Sunday, April 15, 2012


Today is perhaps my favorite holiday of the year--Second Easter, as I like to call it. My dear friend, Janice Padula, always invites folks over for the most AMAZING Mediterranean spread for orthodox Easter. Observe:

As for my contribution, I couldn't help myself but to try and duplicate something cheesy but adorable that I had seen floating around Facebook (via Pinterest) around traditional Eastertime. This platter of peepers took a little longer to make that regular devilled eggs--which take too long as it is--but they were fun, and everyone was greatly amused at the orthodox Easter gathering.

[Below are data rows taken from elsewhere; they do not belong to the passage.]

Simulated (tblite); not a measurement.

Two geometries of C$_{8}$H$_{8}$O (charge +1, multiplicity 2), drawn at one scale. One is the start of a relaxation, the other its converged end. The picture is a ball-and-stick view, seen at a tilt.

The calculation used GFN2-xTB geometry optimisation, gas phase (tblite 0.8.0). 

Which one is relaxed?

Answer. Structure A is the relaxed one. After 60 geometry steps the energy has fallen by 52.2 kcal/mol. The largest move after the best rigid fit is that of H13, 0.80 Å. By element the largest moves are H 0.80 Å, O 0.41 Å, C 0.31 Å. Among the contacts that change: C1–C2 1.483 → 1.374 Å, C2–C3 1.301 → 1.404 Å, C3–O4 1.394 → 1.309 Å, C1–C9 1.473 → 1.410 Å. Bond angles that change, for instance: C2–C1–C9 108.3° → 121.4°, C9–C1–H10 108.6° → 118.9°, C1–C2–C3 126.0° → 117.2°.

Just prepare your favorite devilled egg recipe, but instead of cutting the hard-cooked eggs in half lengthwise, cut the top third or so off, width-wise. (If the yolk doesn't pop out easily, try coaxing it out with the small end of a mellon baller.) Pipe the filling into the bigger/bottom part from a sandwich baggie with the corner snipped off, really heaping it up, then top with the other piece of white. Finally, fashion eyes with small bits of black olive and beaks with a teeny triangle of carrot. SO CUTE!


Lazarus said...

If it's Orthodox, then it's not Easter. You probably are aware, Easter comes from the pagan goddess Ishtar. Orthodox refer to the feast of the Resurrection as Pasha (greek for PASSOVER). This IS the Christian Passover, and the symbolism behind the two names (Easter and Pascha) have very significant and particular meanings. My point here is not to make a mountain of a molehill, but to remind us that words really do contain theological importance worth preserving and being clear about. Our faith and theology is more valuable than any particular cultural expression, and Pascha isn't the 'orthodox' name for Easter. Easter, as a term, is an unfortunate western debasement of the holy feast of the Resurrection of our Lord.

Joy Bugaloo said...

Yes, I do appreciate the distinction between American holiday with its springtime/pagan roots and the sacred/religious holy day celebration. I did not intend to conflate the two theologically, only culinarily! Pardon for any offense, and thanks for your insightful comment and for visiting my little blog.